Thug: You got the stuff?
Me:*opens briefcase revealing 7 ducklings*
T: The deal was 8
M: I’m just the delivery guy *my hat quacks softly*
*crashes through ceiling into kitchen*
Wife:You were doing karate in the attic again weren’t you
Me:*panting* No *nunchucks hit me in face*
Her: Use your hands to pleasure me
Me: Uh, ok *picks up phone and orders food*
Friend: Take my advice, girls love guys with pets
*later*
Me:*holding a snake to date’s face* his name -stop screaming- his name is Carl.
*At restaurant trying to impress date*
Me: How are these prepared?
Waiter: The dinosaur chicken nuggets? In a microwave.
Me: Excellent.
Interview
Boss: What could you bring to this company?
Me: Well I guess I could bring my stereo, but I get to choose what we listen to.

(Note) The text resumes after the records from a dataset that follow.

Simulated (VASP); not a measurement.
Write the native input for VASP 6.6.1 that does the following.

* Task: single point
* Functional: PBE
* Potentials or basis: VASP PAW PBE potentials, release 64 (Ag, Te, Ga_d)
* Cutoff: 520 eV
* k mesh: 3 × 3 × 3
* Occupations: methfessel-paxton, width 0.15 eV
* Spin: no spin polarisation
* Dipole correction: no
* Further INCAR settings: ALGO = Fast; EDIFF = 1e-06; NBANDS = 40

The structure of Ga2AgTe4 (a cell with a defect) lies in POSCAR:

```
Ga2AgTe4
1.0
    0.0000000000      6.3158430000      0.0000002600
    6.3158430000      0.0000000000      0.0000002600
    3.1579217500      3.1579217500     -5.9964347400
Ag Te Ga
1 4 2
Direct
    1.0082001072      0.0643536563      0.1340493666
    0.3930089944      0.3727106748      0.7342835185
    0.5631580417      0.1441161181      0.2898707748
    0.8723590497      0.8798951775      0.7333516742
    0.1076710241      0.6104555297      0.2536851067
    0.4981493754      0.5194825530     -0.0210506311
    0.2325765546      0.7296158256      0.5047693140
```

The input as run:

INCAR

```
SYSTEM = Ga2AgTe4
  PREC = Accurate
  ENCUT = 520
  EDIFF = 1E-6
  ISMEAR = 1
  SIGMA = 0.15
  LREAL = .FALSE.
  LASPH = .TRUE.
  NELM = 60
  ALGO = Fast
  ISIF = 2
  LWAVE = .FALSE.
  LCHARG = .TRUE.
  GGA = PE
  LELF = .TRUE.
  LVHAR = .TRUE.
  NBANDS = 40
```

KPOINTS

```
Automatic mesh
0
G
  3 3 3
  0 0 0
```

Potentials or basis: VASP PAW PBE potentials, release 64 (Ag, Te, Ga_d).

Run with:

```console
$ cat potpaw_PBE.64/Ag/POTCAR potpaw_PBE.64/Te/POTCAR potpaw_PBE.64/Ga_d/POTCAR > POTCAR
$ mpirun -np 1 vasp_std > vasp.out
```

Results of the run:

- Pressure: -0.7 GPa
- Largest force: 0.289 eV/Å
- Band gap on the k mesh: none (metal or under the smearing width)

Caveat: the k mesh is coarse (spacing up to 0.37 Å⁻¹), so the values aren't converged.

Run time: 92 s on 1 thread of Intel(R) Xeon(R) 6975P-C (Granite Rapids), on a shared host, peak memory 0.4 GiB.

Interviewer: What drives you?
Me: The bus mostly
Interviewer: I mean what motivates you to get out of bed in the morning?
M: missing the bus
Me:*shows up to 1st date with giraffe*
Her: OMG, can this date get any better
Me:*pulls out saddle* You bet giraffe it can
Me: I can’t seem to lose weight
CW: Have you tried cutting back on your sugar intake
Me:*stirring coffee with snickers bar* What do you mean
Interview
Boss: Greatest weakness
Me: Sometimes I answer questions with 90s rap lyrics
B: Is that here on your resume
M: Whoomp, there it is
1st Date
Me: Just warning you. I get freaky.
Her: Oh yeah? How freaky.?
Me:*thinking of using pizza rolls as a pizza topping* So freaky.
At his funeral. I lay my hand on your shoulder. I apply pressure, gently, in an attempt to move you from in front of the snack table.